Monday, October 31, 2011


Everybody has seen jack-o-lanterns, and a lot of people have even carved them personally, but do you know how jack-o-lanterns got started?  Well, it's a very interesting story, and I'm about to tell it to you.

A long time ago in Ireland, there was a a man called Stingy Jack, and one day he asked the Devil to have a drink with him.  So they went to a pub and had a drink, but then Jack didn't want to pay because he was stingy, just like his name said.  So he talked the Devil into turning himself into a coin, and that way Jack could use the coin to pay the bill.  After that, the Devil would change back to his usual self, and Jack wouldn't be out any money.

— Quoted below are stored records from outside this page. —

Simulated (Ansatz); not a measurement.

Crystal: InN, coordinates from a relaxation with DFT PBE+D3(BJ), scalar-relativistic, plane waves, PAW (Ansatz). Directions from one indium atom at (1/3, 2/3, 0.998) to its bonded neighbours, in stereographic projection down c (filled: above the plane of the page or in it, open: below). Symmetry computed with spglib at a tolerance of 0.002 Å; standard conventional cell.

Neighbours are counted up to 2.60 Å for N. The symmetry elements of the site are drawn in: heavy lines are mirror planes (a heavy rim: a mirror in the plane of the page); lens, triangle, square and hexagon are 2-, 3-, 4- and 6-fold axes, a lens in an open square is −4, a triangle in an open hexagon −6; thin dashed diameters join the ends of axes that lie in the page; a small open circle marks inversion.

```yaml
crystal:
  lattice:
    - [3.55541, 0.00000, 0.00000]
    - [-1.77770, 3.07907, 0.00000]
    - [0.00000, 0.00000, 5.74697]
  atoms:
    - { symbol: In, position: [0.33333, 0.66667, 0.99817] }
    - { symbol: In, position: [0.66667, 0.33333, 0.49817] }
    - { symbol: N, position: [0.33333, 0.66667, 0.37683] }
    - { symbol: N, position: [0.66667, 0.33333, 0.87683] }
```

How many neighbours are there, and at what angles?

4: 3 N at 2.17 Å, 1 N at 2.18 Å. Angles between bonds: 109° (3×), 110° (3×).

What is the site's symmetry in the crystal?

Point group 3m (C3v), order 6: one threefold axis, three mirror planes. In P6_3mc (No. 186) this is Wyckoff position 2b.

So the Devil agreed to do this, and he changed into a coin.  But Jack decided to keep the coin instead of paying the bill, and he stuck the coin into his pocket, right next to a cross.  And in this way, the devil was trapped, and he couldn't change back into the Devil.  But finally Jack freed the Devil from the coin, except that first he made the Devil promise to leave him alone for a year.  Also Jack got a promise that the Devil wouldn't take his soul, in case Jack died.

Scary cat witch
Then later, Jack tricked the silly Devil again and made him climb a tree to get a piece of fruit.  As soon as the Devil got up in the tree, Jack carved a cross on the tree, and this made it so that the Devil couldn't come down from the tree until he promised not to bother Jack for 10 years.  But Jack only lived a little while longer, and when he died, he was too naughty to get into heaven.  And he couldn't go to hell either because the Devil had promised not to take his soul.

Death Star pumpkin
So Jack asked the Devil where he should go and what he should do.  And the Devil said that Jack must wander the earth forever in the dark of night.  Then he gave him a coal from the eternal fires of hell, and Jack carved out a turnip to carry his coal in.  And after that, Jack roamed around, always looking for a place to rest, and people called him "Jack of the Lantern," or "Jack o' Lantern" for short.

Traditional Irish turnip lantern
from early 20th century
Another meaning for jack-o-lantern was a night watchman, because watchmen carried lanterns.  This term began to be used in 1837.  And pretty soon, the Irish started carving faces in turnips or other vegetables such as rutabagas, potatoes, and beets.  Then they put a candle in the vegetable and put it in their window or by their door to scare away evil spirits such as Stingy Jack.  Scottish people did this, too, and when immigrants came to America, they brought the tradition with them.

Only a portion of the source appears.